Danzy Senna is the author of five critically acclaimed books of fiction and nonfiction, including her award-winning first novel Caucasia, and her most recent novel, New People, selected as a New York Times Notable Book and one of Time Magazine’s Best Novels of the Year. Senna is a recipient of the Whiting Writers Award and the Dos Passos Prize for Literature. She lives in Los Angeles and is a Professor at the University of Southern California.
Jeff Sharlet (Chair) is the bestselling author or editor of six books, including The Family, C Street, and Sweet Heaven When I Die. He is an editor at large for VQR and a contributor to a number of other periodicals, including The New York Times Magazine, Harper’s Magazine, Esquire, and GQ, for which his story on LGBTQ life in Russia won a National Magazine Award. Sharlet is an associate professor of English and Creative Writing at Dartmouth College.

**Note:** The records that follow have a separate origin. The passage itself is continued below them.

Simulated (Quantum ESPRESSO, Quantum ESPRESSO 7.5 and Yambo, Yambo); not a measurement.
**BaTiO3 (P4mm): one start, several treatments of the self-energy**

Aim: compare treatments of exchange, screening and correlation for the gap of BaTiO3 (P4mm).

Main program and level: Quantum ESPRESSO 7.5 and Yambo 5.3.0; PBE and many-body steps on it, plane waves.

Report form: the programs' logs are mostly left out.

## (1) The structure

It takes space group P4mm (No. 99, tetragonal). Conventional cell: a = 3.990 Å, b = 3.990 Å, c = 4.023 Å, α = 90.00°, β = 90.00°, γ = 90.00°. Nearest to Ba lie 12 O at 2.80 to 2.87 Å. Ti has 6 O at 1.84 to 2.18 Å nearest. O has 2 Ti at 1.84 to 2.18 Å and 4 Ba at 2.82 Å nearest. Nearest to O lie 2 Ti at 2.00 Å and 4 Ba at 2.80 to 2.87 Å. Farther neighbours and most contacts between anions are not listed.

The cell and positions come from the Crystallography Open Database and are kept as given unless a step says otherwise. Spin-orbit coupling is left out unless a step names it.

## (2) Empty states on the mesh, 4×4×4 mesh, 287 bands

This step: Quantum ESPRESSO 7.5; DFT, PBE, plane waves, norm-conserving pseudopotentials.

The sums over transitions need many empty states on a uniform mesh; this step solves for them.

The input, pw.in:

Mark Wunderlich (Chair) is the author of four books of poetry, the most recent of which is God of Nothingness, forthcoming from Graywolf Press. His other collections include The Earth Avails, which received the Rilke Prize, Voluntary Servitude, and The Anchorage, which received the Lambda Literary Award. He has received fellowships from the National Endowment for the Arts, the Civitella Ranieri Foundation, Massachusetts Cultural Council, and elsewhere, and his poems have appeared in the New York Times Magazine, New Republic, Poetry, The Paris Review, and have been featured on NPR’s All Things Considered. He is the director of the Bennington Writing Seminars graduate writing program and lives in New York’s Hudson Valley.
Idra Novey (Chair) is the award-winning author of the novels Those Who Knew and Ways to Disappear. Her translations include Clarice Lispector’s The Passion According to G.H. and Leaning Against This Late Hour, a forthcoming volume of poems by Garous Abdolmalekian, which she co-translated with Ahmad Nadalizadeh. She teaches fiction in the Creative Writing Program at Princeton University.
An Na (Chair) is the author of four novels, including The Place Between Breaths, The Fold, Wait for Me, and A Step from Heaven, which was a National Book Award Finalist and won the Michael L. Printz Award. Her honors include the International Reading Association Award and the Parents Choice Gold Award, and her books have been named as ALA Best Books for Young Adults and New York Times Notables. She teaches at Vermont College of Fine Arts in the Writing for Children and Young Adults MFA.
Chair, Translated Literature 2018 – Harold Augenbraum is Acting Editor of The Yale Review. He is the former Executive Director of the National Book Foundation and was a Franke Visiting Fellow at Yale University. He has translated, among others, the works of José Rizal, Juan Rulfo, Cabeza de Vaca, J.Á. González Sainz, and the poetry of Marcel Proust. His most recent translation is the 1885 Filipino novel Nínay by Pedro Paterno, under a fellowship from the National Endowment for the Arts.
Laila Lalami is the author of Hope and Other Dangerous Pursuits; Secret Son; and The Moor’s Account, which won the American Book Award, the Arab American Book Award, the Hurston/Wright Legacy Award, and was a finalist for the Pulitzer Prize. Her essays have appeared in The New York Times, Los Angeles Times, The Washington Post, The Nation, Harper’s Magazine, and The Guardian. A professor of creative writing at the University of California at Riverside, she lives in Los Angeles.
Robin Benway is the acclaimed author of Emmy & Oliver, the Also Known As series, The Extraordinary Secrets of April, May, & June, and Audrey, Wait! Benway’s books have been published in sixteen languages, won international awards, and been bestsellers in several countries. Formerly a bookseller and book publicist, she lives in Los Angeles.
Meg Medina is the 2012 Ezra Jack Keats New Writers medal winner for Tía Isa Wants a Car, and a Pura Belpré winner for Yaqui Delgado Wants to Kick Your Ass, and Mango, Abuela and Me. Her novel, Burn Baby Burn, named NAIBA’s 2016 YA Book of the Year, was longlisted for the 2016 National Book Award and was a finalist for both the Kirkus Prize and the Los Angeles Book Prize. In 2014 she was named one of the CNN 10 Visionary Women in America.